Scottish election chief payouts inquiry begins

Polling station Image copyright Thinkstock
Image caption Returning Officers are responsible for ensuring elections are administered effectively in their constituencies

A Holyrood inquiry to examine the system that gives highly-paid council chief executives extra payments for running elections has begun.

The local government committee is responding to public concern about the fees.

The chief executive of Glasgow City Council received a total of £54,349 for overseeing the 2016 Scottish election and the EU referendum.

Other senior local authority chiefs were given similar sums of money.

This is in addition to their annual salaries - with approximately £160,000 being paid to Glasgow's chief executive and £165,000 to Edinburgh's top official.

The Scottish Parliament's local government committee convener, Bob Doris, wants to see if the system needs reform.

Mr Doris said: "The committee's heard that, in the last couple of years alone, £1m of additional payments has been made.

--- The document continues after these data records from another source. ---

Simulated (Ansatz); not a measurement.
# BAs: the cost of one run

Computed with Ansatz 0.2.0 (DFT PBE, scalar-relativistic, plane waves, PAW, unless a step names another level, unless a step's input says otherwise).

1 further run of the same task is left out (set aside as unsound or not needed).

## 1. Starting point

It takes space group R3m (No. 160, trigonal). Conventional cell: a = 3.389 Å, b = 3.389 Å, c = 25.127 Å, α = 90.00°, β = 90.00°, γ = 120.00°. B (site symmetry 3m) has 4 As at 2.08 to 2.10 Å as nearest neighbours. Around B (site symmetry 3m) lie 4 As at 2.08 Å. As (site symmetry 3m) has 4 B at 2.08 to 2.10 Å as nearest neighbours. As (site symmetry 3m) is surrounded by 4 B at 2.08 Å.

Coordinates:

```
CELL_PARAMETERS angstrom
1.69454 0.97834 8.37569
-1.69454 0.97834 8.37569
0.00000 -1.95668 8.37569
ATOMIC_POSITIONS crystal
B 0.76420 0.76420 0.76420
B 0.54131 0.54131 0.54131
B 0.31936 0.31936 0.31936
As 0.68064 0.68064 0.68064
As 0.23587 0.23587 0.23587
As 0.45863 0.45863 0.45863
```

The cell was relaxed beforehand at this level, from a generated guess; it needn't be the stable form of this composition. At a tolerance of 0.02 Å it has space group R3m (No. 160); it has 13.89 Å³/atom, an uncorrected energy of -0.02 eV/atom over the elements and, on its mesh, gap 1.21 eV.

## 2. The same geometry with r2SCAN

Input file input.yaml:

"So we'll need to get additional information why those payments have been made, whether they're justified, what work's entailed to justify those payments and to dig beneath it and find out if they're appropriate for future elections or not."

The payments are often shared with deputies or junior staff and some returning officers donate some of the money to charity.

Potential earnings of Scotland's top returning officers
Chief Executive Salary Indyref 2014 UK election 2015 Scottish election 2016 EU referendum
Annemarie O'Donnell (Glasgow) £160,000 approx - £22,663 £33,238 £21,111
Steven Grimmond (Fife) £147,622 £13,789 £14,353 £21,645 £12,663
Lindsay Freeland (S.Lanarkshire) £149,000 - £156,000 £11,776 £11,886 £17,188 £11,515
Andrew Kerr (Edinburgh) £165,000 - - £25,866 £15,492
Steve Barron (Highland) £142,926 £8,821 £9,017 £13,690 £8,131
Angela Scott (Aberdeen) £144,000 (estimated) £8,267 £6,512 £13,081 £7,266

A familiar face at big electoral events is Mary Pitcaithly, chairwoman of the Electoral Management Board for Scotland.

She announced the result of the 2014 Scottish independence referendum and the result for the EU referendum north of the border.

Speaking to BBC Scotland, Ms Pitcaithly said: "It would be appropriate if people are concerned about the level of remuneration for there to be some objective review and we're entirely content for that to happen.

"But it would be wholly inconsistent with practice elsewhere if duties of the scale and the degree of responsibility and the civic importance of the returning officer role were to be not remunerated at all."

Jonathon Shafi, the Electoral Reform Society Scotland campaigns organiser, gave evidence to the committee.

The society's Scottish director Willie Sullivan said: "I think if anybody looks at even what chief executives of local authorities get paid - and then look at this additional money put on it - they'll say there's something not working in the system when some people are able to get that money out of it."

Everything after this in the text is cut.